I guess our neighborhood is going upscale.
I say this because the last time I went on a walk, I saw a new house half a mile away that is straight out of Versailles. I reported the sighting to some of our other neighbors, since we’re all very concerned (read: nosy) about real estate.
Eleven years ago, for example, when my family and I moved into our house and did a fair amount of renovating, I used to see people walking past our house, craning their necks, trying to peer in our windows from the street. Man, talk about busybodies, I used to think.
These days, I find myself doing the same thing. It’s a neighborhood pastime.
Our neighbor, H, (who would probably kill me for using her entire first name) is always sneaking into houses that are being built or renovated in our area. Ordinarily, she’s a very polite, decorous person, but the sight of a house being worked on draws her in like a siren and and turns her brazen and shameless. She can always find an unlocked back door or window. One time, she practically forced me to go with her into a house that had been worked on for months, much to our communal dismay. (Where did the money come from? Why did they have to start pounding nails and firing up chainsaws at 7 a.m. on Saturdays? Were all those renovations going to make our own houses look shabby by comparison? Well, we knew the answer to that one: Yes.)
I went along, but felt very guilty about it, so probably won’t do it again, until H gets really pushy about the whole thing and I have to face a breaking-and-entering charge just to be collegial and neighborly.
Anyway, I guess we should be patting ourselves on the backs since property values are doubtless going up and someday our heirs will be very happy with us. But something keeps nagging at me: The swankier our neighborhoods get, aren’t they getting a whole lot less interesting?
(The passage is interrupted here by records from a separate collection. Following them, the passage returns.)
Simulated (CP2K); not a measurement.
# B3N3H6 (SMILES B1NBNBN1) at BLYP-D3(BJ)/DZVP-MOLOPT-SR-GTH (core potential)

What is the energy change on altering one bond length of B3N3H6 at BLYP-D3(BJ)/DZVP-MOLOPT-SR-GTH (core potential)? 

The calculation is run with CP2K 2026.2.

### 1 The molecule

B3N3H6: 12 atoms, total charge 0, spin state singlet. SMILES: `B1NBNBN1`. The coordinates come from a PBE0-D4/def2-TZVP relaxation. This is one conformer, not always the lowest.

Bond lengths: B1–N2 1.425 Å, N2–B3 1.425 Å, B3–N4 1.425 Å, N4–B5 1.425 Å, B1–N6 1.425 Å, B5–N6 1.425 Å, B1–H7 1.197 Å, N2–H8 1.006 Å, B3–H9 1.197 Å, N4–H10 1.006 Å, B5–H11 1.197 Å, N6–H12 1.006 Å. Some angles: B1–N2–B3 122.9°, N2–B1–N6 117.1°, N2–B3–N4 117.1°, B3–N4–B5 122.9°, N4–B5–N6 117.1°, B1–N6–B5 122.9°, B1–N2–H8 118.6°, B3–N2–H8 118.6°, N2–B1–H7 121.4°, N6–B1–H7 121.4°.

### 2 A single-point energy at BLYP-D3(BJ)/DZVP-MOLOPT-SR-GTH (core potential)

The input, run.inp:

I think back to our neighborhood in Dallas, which is now swamped with cookie-cutter McMansions. Who’s replaced the two neighbors at the end of the block — the ones who feuded because of a he-said, she-said disagreement? (She said he exposed himself to her one day in the front yard; he said she was hallucinating. They grew an enormous hedge between their houses as a monument to their mutual loathing.) Or the elderly neighbor who left a half-filled mayonnaise jar in his front yard to keep dogs away?
In our current neighborhood, we lost our most colorful character recently when he decamped to the coast. We miss him! Every morning, we could wake up and peer out the front windows. If he was wearing a shirt, then we knew the temperature was above 60 degrees outside. Who needed a thermometer, when you had the shirt alert? He also flew a flag from the country or state of the person he was currently sleeping with, so we always had a jumpstart when introductions occurred. (Oh, so you’re from Scotland? Well, isn’t that a surprise?)
Or the child molestor. We don’t miss him, but his presence had a way of keeping the neighborhood in close touch. After he went back to prison and his house was sold, then razed, we had a neighborhood party to commemorate the passage. One of us was going to bring holy water to dump on his yard, but somehow that fell through. So we just toasted his departure with some champagne, then went home.
Somehow, I’m thinking, the people who move into the Versailles knockoff just won’t be that oddball, that fascinating, that rousing to neighborhood spirit. But maybe I’m wrong. Maybe building an 8,000 square foot French-influenced house for a family of four in Central Texas is its own, new kind of quirkiness. I’m going to be walking past the house pretty often, so I’m sure I’ll find out.
(Copyright 2008 by Ruth Pennebaker)
Sometime just as interesting, or perhaps, more so, is noticing how we’ve changed in what we notice, see, etc. I like this exercise, of contrasting the same block from more than a decade ago with this post (or maybe the other way around).